I had a bit of a lie-in this morning. I didn't intend to, it just worked out that way, which meant that after showering and having breakfast we had to crack on with the day’s jobs.
Firstly it was the British Military Cemetery and Monument (GPS: N50.286814 E2.760907) on the edge of town. We were hoping to catch the freebie minibus that circles the town but couldn't find a bus stop for it. Instead I had to lug the cameras and Mac's (it was a bit cool and cloudy with spits of rain in the air) all the way there in my backpack. Once we arrived we set about taking some photographs and video shots. The biggest disappointment was the difficulty in reading the names higher up on the wall of the Monument.
Basically it started off as a cemetery which the Brits began filling with British and Allied bodies as soon as they took over the administration of Arras. At the end of the war the French bodies which were there were removed for reburial in their own cemeteries, and where they had laid, the Monument element of the site was created. There is one to the fliers of the war, lost in battle, and walls constructed on which the names of something like 35,000 names are engraved. These are the names of those with no known grave, which includes my distant relative.
In the light we had to work with, if we stood close to the wall and looked up we couldn't read most of the names up high. If we walked backwards far enough we could see the names, but from that distance they couldn't possibly be read. In the end we came up with a cunning plan. Rosina was the spotter. Once we had identified where his name (A. Ruse) was using sharp eyes and the zoom lens on the camera, we marked the spot with the end of the video camera's monopod and then took the pictures.
That done we were going to look at the Citadel next door but today was its first day of closure for maintenance work. They're probably tidying it up as the 'Tour de France' passes right by both the Citadel and Cemetery on 8th July. Back in to town then for a spot of lunch. Today it was to be a toasted ham sandwich with some rabbit food on the plate. We also ordered one portion of fries to share between us (being a tourist is not only expensive but also hard work). The fries never arrived and my lettuce was covered in some ghastly dressing. The Yanks are just as bad, they can't leave food alone, the number of amazed looks we got in America when we told waiters we didn't want dressings. To them it was simply unheard of not to have perfectly good food disguised with blue cheese dressing etc etc. When The Chef went to pay the bill the fries were included, so she put them right and we didn't leave a tip.
After lunchiepoo's I wanted to go up the Bell Tower at the Town Hall for a few video shots from up high. The Chef isn't a big fan of heights, and besides which she had forgotten to get the chicken pieces out of the freezer for tonight's chicken curry. So she made her way back home.

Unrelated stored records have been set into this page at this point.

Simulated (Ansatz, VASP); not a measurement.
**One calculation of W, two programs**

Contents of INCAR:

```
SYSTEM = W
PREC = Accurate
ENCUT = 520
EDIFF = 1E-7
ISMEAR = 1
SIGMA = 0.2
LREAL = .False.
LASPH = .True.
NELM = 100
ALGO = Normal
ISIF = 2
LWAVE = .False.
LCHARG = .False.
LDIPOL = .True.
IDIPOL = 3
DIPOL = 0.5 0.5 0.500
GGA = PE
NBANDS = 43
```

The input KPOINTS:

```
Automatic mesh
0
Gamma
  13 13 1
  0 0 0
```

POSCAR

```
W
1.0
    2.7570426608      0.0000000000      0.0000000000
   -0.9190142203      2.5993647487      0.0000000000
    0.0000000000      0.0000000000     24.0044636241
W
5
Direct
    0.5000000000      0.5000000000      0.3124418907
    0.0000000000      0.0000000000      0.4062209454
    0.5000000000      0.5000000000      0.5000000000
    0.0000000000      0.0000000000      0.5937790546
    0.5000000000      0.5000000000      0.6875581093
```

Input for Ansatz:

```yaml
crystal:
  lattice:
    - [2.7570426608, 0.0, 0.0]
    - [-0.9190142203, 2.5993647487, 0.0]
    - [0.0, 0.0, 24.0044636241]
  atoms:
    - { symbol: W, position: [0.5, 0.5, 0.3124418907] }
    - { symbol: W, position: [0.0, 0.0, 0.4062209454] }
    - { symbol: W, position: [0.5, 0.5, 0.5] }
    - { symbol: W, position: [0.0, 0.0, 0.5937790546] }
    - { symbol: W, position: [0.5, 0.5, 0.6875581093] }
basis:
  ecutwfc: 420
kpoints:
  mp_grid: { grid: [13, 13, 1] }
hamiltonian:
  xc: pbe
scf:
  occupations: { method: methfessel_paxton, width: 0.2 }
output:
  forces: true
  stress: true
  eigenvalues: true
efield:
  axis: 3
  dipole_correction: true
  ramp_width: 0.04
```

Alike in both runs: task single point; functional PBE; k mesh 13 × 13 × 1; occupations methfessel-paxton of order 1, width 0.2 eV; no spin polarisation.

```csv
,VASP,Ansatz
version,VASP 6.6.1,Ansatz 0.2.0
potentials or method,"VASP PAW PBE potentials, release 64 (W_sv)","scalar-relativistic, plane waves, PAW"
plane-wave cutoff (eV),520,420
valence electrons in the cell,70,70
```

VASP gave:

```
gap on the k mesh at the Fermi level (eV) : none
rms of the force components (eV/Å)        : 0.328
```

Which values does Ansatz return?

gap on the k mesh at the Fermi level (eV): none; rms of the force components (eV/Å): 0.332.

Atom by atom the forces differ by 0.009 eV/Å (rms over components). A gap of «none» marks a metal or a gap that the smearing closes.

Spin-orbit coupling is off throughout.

I went in to purchase a ticket for €3 and my own personal humiliation. Having bought the ticket I went down the stairs to catch the lift to the top, well the top barring a further 40-odd winding steps that is. So there I was having found a wrought iron gate filled in with clear Perspex for security I suppose. I could see a turnstile through the door and the entrance to the lift. I stood there for ages assuming that the lift must have an attendant who would bring it down with a group and then take me up. There was an intercom on the wall and I wondered if perhaps I should press it to tell them I was there and waiting for a lift, then thought better of it. After further waiting I tried pushing the door - nothing, so back upstairs to the Tourist Office reception desk I went where a very pleasant young lady explained the problem to me, and seeing the disbelief on my face came downstairs with me. Then all she did was hold the handle on the door and PULLED it open! A point to remember then, if a door doesn't open when you push it, try pulling it.
I had the lift all to myself and up I went. It was a bit breezy at the top; in fact the closer we've got to the UK the more the weather has seemed like a typical English summer. I did my video shots and then made my way back down and home.
On my return I filled the fresh water tank back up to about half full, enough for our showering needs etc for tonight and the morning. We will then be securing everything and making our way to Calais. It's a good thing we checked the ticket this evening as I was certain that I'd booked another very late crossing, but for some reason I booked it for 17:55, so it looks as if we'll be arriving back home tomorrow evening.
Tomorrow will be a long day, but before leaving this area I want to pop back down to Wellington Quarry and buy a book, and then drive to the village area about five miles away where the relative most likely fell, and still remains out there. On checking a map at the Tourist Office I spotted that 'Wancour' does in fact have a 't' on the end of it, so I'm wondering if the Manager at the Quarry was having a laugh at my expense when he photocopied his diagram for me. Tomorrow we will find out for sure.
This evening was spent watching the film 'Jersey Boys' based on the life of Frankie Valli whose music I very much like. Rather disappointing, and nothing like as good as the stage show. It was directed by Clint Eastwood who perhaps should have stayed as Rowdy Yates in 'Rawhide' or Dirty Harry.